The above question continues to come up every so often in the Free Legal Service program that I run for the members of the Independent Insurance Agents of Georgia. There is no definitive answer to the question in either the Insurance Code of Georgia or the regulations or other pronouncements issued by the Georgia Insurance Commissioner’s Office. However, I have advised my clients for a long time that a very strong argument can be made that the payment of referral fees is permissible, as long as their payment is not conditioned on the purchase of an insurance product by the person or business who is the subject of the referral.
The basis for my argument is that the law most often cited in support of the position that the payment of referral fees is illegal is the prohibition on the sharing of commissions by an insurance agent with a person or entity that is not licensed by the Insurance Commissioner’s Office. I agree that this prohibition would most likely make illegal the payment of a referral fee only for referrals that resulted in the sale of an insurance policy or other product. In that situation, it is easy to see how the agent or agency could be said to be sharing the commissions earned for such a sale with the referral source.

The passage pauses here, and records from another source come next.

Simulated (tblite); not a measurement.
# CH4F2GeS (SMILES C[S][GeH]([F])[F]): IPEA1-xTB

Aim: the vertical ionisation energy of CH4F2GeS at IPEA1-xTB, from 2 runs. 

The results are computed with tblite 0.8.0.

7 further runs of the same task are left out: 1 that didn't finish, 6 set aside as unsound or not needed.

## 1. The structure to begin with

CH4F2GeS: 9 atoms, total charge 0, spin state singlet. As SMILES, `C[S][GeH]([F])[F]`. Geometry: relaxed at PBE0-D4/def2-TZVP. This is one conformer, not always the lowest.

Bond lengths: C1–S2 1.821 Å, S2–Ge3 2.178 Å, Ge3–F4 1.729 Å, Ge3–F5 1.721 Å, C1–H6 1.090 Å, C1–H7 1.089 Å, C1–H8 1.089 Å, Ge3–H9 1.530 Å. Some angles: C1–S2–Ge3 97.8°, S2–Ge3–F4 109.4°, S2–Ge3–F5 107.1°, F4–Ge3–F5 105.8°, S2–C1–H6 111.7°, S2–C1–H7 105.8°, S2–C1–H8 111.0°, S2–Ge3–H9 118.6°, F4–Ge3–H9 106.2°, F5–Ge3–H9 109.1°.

However, if the referral fee is paid regardless of whether the person or business who is referred buys an insurance policy or other product from the agent or agency, to say that such an arrangement would be the sharing of commissions with an unlicensed person would mean that an agency could not pay its employees who are not licensed by the Insurance Commissioner’s Office for the services rendered to the agency. This because the source of the compensation paid to those employees was the commissions received by the agency for the insurance policies and other products it sold to its customers.
Obviously, such an interpretation of the law would make it cost prohibitive, if not impossible, for many agencies to conduct their business activities. The passage of an amendment to the anti-rebate law by this year’s General Assembly lends further support to my argument. In a change that took effect on July 1, 2016, that law was amended to allow an insurance company or producer to give a customer or potential customer certain kinds of gifts as part of an “advertising” or “promotional” program, as long as the giving of such gifts was not conditioned on the purchase or renewal of an insurance policy by the recipient of the gift. (Click here for more details on this new law).
If an agent and presumably an agency can give a customer or potential customer a gift as long as it is not conditioned on the purchase or renewal of an insurance policy, there is no difference in giving a fee or other gift to a third party for referring a potential customer regardless of whether that potential customer buys an insurance policy.